Two gems, Gary. I love those 93OTs.
Fine pair, Gary.

Every time I see a 93OT, I says to myself, Self, that’s a good lookin knife.
Thanks for the support, Bart & Jeff.

I won that NIB 93OT in a GAW here years ago from a member who lived in Sardinia. I think I found out I won when I was in Spain visiting my daughter who lived there at the time, and the generous GAW guy mentioned that he would be in Madrid on business for a couple of days after Christmas, and proposed that we meet and he could deliver the knife personally. Unfortunately, my daughter was "showing me around the country" and we left Madrid the morning after Christmas to visit Sevilla and Grenada for about 5 days, I think. Probably the closest I've come to meeting a BF member in person so far.
Jeff, I agree it's a good lookin knife, but I probably prefer the same two blades on opposite ends (like your Buck Forum knife, I think).
Thanks for asking, Jack, although it was not the most exciting Pi Day I've ever experienced.

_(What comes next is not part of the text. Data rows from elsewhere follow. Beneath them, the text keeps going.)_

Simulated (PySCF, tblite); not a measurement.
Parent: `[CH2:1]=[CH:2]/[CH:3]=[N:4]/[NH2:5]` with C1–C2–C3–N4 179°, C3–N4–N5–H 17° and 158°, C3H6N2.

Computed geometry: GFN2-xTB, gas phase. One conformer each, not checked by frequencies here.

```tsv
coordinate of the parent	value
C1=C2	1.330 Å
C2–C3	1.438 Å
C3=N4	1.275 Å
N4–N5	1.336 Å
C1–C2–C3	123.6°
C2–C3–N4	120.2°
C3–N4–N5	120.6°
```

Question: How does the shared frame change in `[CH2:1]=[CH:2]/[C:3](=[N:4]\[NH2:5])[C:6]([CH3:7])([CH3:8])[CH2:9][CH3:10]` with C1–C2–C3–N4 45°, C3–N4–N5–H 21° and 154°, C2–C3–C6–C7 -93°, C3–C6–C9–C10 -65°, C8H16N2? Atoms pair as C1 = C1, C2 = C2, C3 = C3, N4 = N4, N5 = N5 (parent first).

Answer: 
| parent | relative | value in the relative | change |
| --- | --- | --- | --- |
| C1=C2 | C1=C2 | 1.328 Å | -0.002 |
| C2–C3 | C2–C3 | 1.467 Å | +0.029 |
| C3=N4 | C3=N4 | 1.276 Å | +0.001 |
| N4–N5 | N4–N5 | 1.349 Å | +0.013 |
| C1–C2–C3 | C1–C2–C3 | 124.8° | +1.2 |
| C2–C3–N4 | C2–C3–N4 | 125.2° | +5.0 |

Early in the day I received email from my daughter wishing me a Happy Pi Day, to which I responded in kind, and reminded her of a favorite "mnemonic phrase" for helping remember some of the digits of a decimal approximation of π. The next day, she sent me a follow-up which included an illustration of Worf, a Klingon member of Star Fleet in the Star Trek universe, wearing oven mitts and offering a freshly baked pie with the words, "Today is a good day to eat pie." (This is, of course, a riff on the famous Klingon battle cry, "Today is a good day to die!")
Getting back to the arcane pastime of creating phrases to help remember digits of π in order, I spent a few minutes Tuesday morning reviewing some of these phrases. One famous one that I enjoy, attributed to some madcap physicists (aren't they all?

), is
How I want a drink, alcoholic of course, after the heavy lectures involving quantum mechanics. Of course, the way these phrases work is the number of letters in the nth word in the phrase corresponds to the nth digit in a decimal approximation of π. So the italicized phrase above produces this estimate for π:
3.14159265358979... One that I made up for myself is:
May I have a large container of coffee, cream and sugar optional? Naturally, cookies desirable, too, if you consider them. Thanks!
If this sort of thing appeals to you, perhaps you'd like to check out the example here:
http://www.cadaeic.net/cadintro.htm
It includes a "short story" of over 4000 words that corresponds to the first 4000+ digits of π. It has I think 12 or 13 chapters/sections, the first of which is an adaptation of Poe's
The Raven to have the appropriate sequence of word lengths (words with 10 letters correspond to a digit 0 in Pi's decimal representation, and any words of length longer than 10 correspond to TWO consecutive digits from Pi (e.g. a word containing 16 letters would indicate that at that point in the sequence of the approximation of π, the next TWO digits are 1 and 6 in that order). Other sections contain adaptations of other famous literary works by Lewis Carroll, Shakespeare, TS Eliot, Omar Khayyam, and Carl Sandberg. One section goes completely off the deep end and, in addition to doing the Pi thing, it is also written without using the letter o AND it's an acrostic with the first letter of each line starting with a letter whose position in the alphabet corresponds to the appropriate digit of Pi. For example, since π starts 3.14159..., the first six lines of that section start with the letters CADAEI (hence the name of the website).
My department served pie to students at 3:14pm Tuesday, but I teach class from 3 to 3:50 so I couldn't attend. But much to my delight, after I had answered numerous student questions after class (we had a test today) and returned to my office at about 4:15, I saw that there were still several partial pies still in the Reading Room across from my office, so I managed to get a piece of "chocolate silk" pie before someone came to pick up the leftover pies, paper plates, napkins, utensils at about 4:30.
So, Jack, that was my low-key Pi Day! TMI???